Napsal(a) Rev. Julian Duckworth

Judges 15: Samson defeats the Philistines.

At the beginning of this chapter, we learn that the one who gave Samson’s wife to another man was his father-in-law, who thought that Samson truly hated her. He then offered Samson her younger sister instead, saying, “Is she not better? Take her.”

Samson, enraged, took three-hundred foxes and tied them tail-to-tail in pairs, with a lit torch between them. He then released them in the Philistines’ standing grain, vineyards and olive groves to burn up their crops, as revenge for the loss of his wife. In retaliation, the Philistines went and burned her and her father. In a final act of vengeance, Samson killed very many of the Philistines, then went to dwell in the cleft of the rock of Etam.

The Philistines went to Judah, stating their intent to arrest Samson, and the men of Judah passed on the message to him. Samson made the Judeans promise not to kill him themselves, but only to bind him with two new ropes before giving him to the Philistines as a prisoner.

When the Philistines came, Samson broke apart the ropes, and killed a thousand of them with the jawbone of a donkey. Then he threw the jawbone away, and complained to the Lord that he was thirsty. The Lord answered his cry for help by splitting the ground where the jawbone fell, so that Samson could drink the water that flowed from it.

The final verse of this chapter tells us that Samson judged Israel twenty years.


Samson’s marriage to a Philistine woman speaks to the appealing, or even enticing, nature of ‘faith alone’ spirituality, represented by the Philistines. We must stay on our guard, to ensure that we are not caught up in thinking that faith alone will save us. The father offers Samson his wife’s younger sister, saying she is even better, but Samson had already learned to be wary by that point.

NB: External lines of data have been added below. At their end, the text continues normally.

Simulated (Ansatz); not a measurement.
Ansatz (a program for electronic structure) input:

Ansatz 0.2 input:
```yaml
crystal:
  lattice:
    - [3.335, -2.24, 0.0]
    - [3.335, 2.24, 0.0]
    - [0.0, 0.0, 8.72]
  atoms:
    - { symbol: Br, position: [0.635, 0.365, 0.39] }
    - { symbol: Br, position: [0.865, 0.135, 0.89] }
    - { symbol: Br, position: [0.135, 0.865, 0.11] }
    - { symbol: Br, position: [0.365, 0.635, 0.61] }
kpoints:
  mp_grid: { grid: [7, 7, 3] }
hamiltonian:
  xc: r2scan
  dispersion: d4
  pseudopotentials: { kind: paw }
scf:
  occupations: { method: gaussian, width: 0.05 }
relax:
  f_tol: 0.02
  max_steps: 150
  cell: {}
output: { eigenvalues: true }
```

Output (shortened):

The foxes, tied together with their tails lit on fire, vividly describes the twisted and destructive nature of faith alone, and the way it consumes our potential to lead a fruitful life. The Word often depicts the state of a nation or religion through a story illustrating its true nature (True Christian Religion 130)

The cycle of revenge between Samson and the Philistines represents our personal struggles during temptation and our wish to regenerate. Our whole effort during regeneration is to resist sins that might lure us in, and to maintain our intention to live the Word (see Swedenborg’s work, Divine Providence 83[6]). The men of Judah who bind Samson represent our love for the Lord and for everything of the Lord, although this seems contradictory on a surface level. In this case, being ‘bound up’ means to be bound in our commitment to the Lord, so that we are restrained from doing evil (see Swedenborg’s work, Heaven and Hell 577[4]).

Samson stands for the power of the Word acting in our lives to assert what is true, to protect what must be upheld, and to defend against evils. He uses the jawbone of a donkey because a jawbone allows us to eat food (spiritually, nourishment from the Word), and also to proclaim the Lord’s truths. This gives us the power to expose and reject the belief that spirituality consists of faith alone (see Swedenborg’s work, Arcana Caelestia 9049[6]).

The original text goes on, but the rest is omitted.